Three’s a Crowd

CONSIDERING how hard Hollywood finds it to get all of its departments on one track when they make a movie, you are grateful when even one department manages to be good. This is the kind of movie RKO’s “Joan of Paris” is. The good department is the action. The story is concerned with five English fliers grounded in France and trying to escape the Gestapo long enough to get back to England. If the script had made things a little more exciting and the people more substantial and less like Hollywood actors, the movie might have been good enough. As it is, Director Robert Stevenson deserves all of the credit for making a zero script into something which is presentable, if not much else. Stevenson is the director who is up to his ears in dramatic tone. For him that means turning the lights down low, having the people whisper intensely and filming the action very deliberately and slowly. And no other director is so slow. When someone walks downstairs, Stevenson almost shows you his footprints. This time how could he help it if the script wasn’t exciting and nothing happened after all of his pains? At least he made it look harrowing.

This is the picture to introduce the French actress, Michele Morgan, and unfortunately both for the story and herself it’s one of those flubbed introductions that force you to say Pardon me, I didn’t catch the name. As usual, Hollywood was more concerned with making sure she held on to her glamor through everything than in getting a character with significance for story and credibility for you. Then there are Laird Cregar and Paul Henreid who seemed intent on proving they could act. They could, just like Laird Cregar and Paul Henreid.

I don’t know why Columbia called its latest effort “Bedtime Story” unless they figured to put you to sleep with it. But in that case everybody talked too noisily. This noise was intended as satire on the love life of a famous playwright and his equally famous stage-acting wife, and satirically enough, Loretta Young is the actress. If you can manage to fall asleep, wake up for the last few situations, which are funny.

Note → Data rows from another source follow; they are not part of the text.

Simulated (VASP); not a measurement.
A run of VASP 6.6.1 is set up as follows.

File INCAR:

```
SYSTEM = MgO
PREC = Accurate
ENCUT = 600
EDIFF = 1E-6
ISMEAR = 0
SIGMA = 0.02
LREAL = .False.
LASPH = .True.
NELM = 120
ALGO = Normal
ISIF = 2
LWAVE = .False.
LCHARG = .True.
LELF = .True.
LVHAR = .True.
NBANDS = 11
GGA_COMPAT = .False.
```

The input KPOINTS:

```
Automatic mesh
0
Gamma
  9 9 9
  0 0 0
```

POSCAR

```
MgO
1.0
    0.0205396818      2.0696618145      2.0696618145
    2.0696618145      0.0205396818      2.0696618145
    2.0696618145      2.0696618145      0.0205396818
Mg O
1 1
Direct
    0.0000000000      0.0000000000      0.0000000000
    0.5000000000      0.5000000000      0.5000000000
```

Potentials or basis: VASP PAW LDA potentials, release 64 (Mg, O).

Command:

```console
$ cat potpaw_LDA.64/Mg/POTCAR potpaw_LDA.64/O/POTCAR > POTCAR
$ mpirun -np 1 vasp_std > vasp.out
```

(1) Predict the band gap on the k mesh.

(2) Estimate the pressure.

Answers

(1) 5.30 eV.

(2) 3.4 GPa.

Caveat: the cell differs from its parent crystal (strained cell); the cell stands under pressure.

The Russian film “Tanya” is about the Cinderella who “exchanges her humble station, not for the perfumed languor of a shining palace, but for the dignity of free labor.” Quite a sermon. The moral is that the greatest pleasure is for her who turns the most looms. Tanya starts as a household drudge who looks like a butterball and acts like Charlie Chaplin. From there to school; from school to janitor; from janitor to loom worker—first one loom, then two, eight, sixteen, and finally a record, 150 looms at once. Running out of loom room, she becomes an engineer, and on an off day finds time to get married. A working woman’s “Yank at Oxford” and no better.

Breaking in a new Deanna Durbin on the movie-going public is almost certain to call for the soft home-cooking of “You’re Always in My Heart.” This movie, better known as what is home without a father, is the one about the separated parents brought together again by their children. As usual, Kay Francis has to be Mother; Walter Huston is Father because Lewis Stone belongs to MGM. The villain says, “Kay, you’ve been a widow long enough, and I’d like to take over the burden.” Whereupon the governor paroles father Huston in time to save Kay from marrying into wealth, his son from going to the dogs, his operatic daughter from drowning; to make a happy ending happier he achieves radio fame with a harmonica band. And meanwhile the reason for all this, Gloria Warren, turns out to be a good actress in spite of what you’re thinking, likable and professional. But this one is not even recommended for harmonica-lovers.